The Most Famous Monuments Of Italy
The Colosseum or Coliseum, also known as the Flavian Amphitheatre, is an elliptical amphitheatre in the centre of the city of Rome, Italy. Built of concrete and stone, it is the largest amphitheatre ever built and is considered one of the greatest works of architecture and engineering. The Colosseum is situated just east of the Roman Forum. Construction began under the emperor Vespasian in 72 AD and was completed in 80 AD under his successor and heir Titus. It is elliptical in plan and is 189 meters long and 156 meters wide, with a base area of 24,000 square metres. The height of the outer wall is 48 meters. The perimeter originally measured 545 meters.
The central arena is an oval 87 m long and 55 m wide, surrounded by a wall 5 m high, above which rose tiers of seating. The Colosseum has a wide and well-documented history of flora. The Colosseum could hold, it is estimated, between 50,000 and 80,000 spectators and was used for gladiatorial contests and public spectacles such as mock sea battles, animal hunts, executions, re-enactments of famous battles and dramas based on Classical mythology. In 2007 the complex was included among the New 7 Wonders of the World, following a competition organized by New Open World Corporation (NOWC).
Leaning Tower of Pisa
The Leaning Tower of Pisa or simply the Tower of Pisa (Torre di Pisa) is the campanile, or freestanding bell tower, of the cathedral of the Italian city of Pisa, known worldwide for its unintended tilt to one side. The height of the tower is 55.86 metres from the ground on the low side and 56.67 metres on the high side. Construction of the tower occurred in three stages across 199 years.
Work on the ground floor of the white marble campanile began on August 14, 1173, during a period of military success and prosperity. After a phase (1990–2001) of structural strengthening the tower is currently undergoing gradual surface restoration, in order to repair visible damage, mostly corrosion and blackening. These are particularly pronounced due to the tower’s age and its exposure to wind and rain.
Doge’s Palace, Venice
The Doge’s Palace is a palace built in Venetian Gothic style and one of the main landmarks of the city of Venice in northern Italy. The palace was the residence of the Doge of Venice, the supreme authority of the former Republic of Venice, opening as a museum in 1923. Today, it is one of the 11 museums run by the Fondazione Musei Civici di Venezia.

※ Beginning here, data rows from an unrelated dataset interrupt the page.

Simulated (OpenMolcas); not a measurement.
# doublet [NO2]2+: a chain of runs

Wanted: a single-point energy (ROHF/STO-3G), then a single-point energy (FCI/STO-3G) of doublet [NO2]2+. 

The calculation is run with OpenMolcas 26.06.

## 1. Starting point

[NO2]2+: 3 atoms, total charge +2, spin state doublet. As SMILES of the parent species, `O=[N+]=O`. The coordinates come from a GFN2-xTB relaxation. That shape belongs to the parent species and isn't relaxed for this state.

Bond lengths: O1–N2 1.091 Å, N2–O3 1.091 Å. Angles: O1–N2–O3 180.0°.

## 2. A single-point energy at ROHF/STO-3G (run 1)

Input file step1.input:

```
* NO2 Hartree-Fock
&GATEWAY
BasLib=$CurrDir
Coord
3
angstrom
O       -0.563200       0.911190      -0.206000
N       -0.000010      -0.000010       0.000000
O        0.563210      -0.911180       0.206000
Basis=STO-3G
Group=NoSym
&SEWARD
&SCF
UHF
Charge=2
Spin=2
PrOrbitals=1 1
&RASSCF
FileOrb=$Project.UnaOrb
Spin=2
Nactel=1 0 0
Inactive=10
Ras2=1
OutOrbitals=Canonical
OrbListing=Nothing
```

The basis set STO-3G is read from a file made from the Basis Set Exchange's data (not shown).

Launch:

The oldest part of the palace is the façade overlooking the lagoon, the corners of which are decorated with 14th-century sculptures by Filippo Calendario and various Lombard artists such as Matteo Raverti and Antonio Bregno. The north side of the courtyard is closed by the junction between the palace and St.Mark’s Basilica, which used to be the Doge’s chapel. At the center of the courtyard stand two well-heads dating from the mid-16th century.
St. Peter’s Basilica
The Papal Basilica of St. Peter in the Vatican or simply St. Peter’s Basilica is a Late Renaissance church located within Vatican City. St. Peter’s is a church in the Renaissance style located in the Vatican City west of the River Tiber and near the Janiculum Hill and Hadrian’s Mausoleum. Its central dome dominates the skyline of Rome.
The basilica is approached via St. Peter’s Square, a forecourt in two sections, both surrounded by tall colonnades. St. Peter’s has many strong historical associations, with the Early Christian Church, the Papacy, the Protestant Reformation and Catholic Counter-reformation and with numerous artists, most significantly Michelangelo. As a work of architecture, it is regarded as the greatest building of its age. St. Peter’s is one of the four churches of Rome that hold the rank of Major Basilica.
The Vatican Museums are the museums of the Vatican City and are located within the city’s boundaries. They display works from the immense collection built up by the Popes throughout the centuries including some of the most renowned classical sculptures and most important masterpieces of Renaissance art in the world. The Vatican Historical Museum was founded in 1973 at the behest of Pope Paul VI and was initially hosted in environments under the Square Garden.
In 1987 it was moved to the main floor of the Apostolic Palace of the Lateran and opened in March 1991. The museum houses works of Greek and Roman sculpture. Some notable galleries are, Greek Cross Gallery, Sala Rotonda, Gallery of the Statues, Gallery of the Busts, Gallery of the Busts. Visitors usually more than 4 million people visit the Museums every year. In 2011, the number of visitors reached 6 million.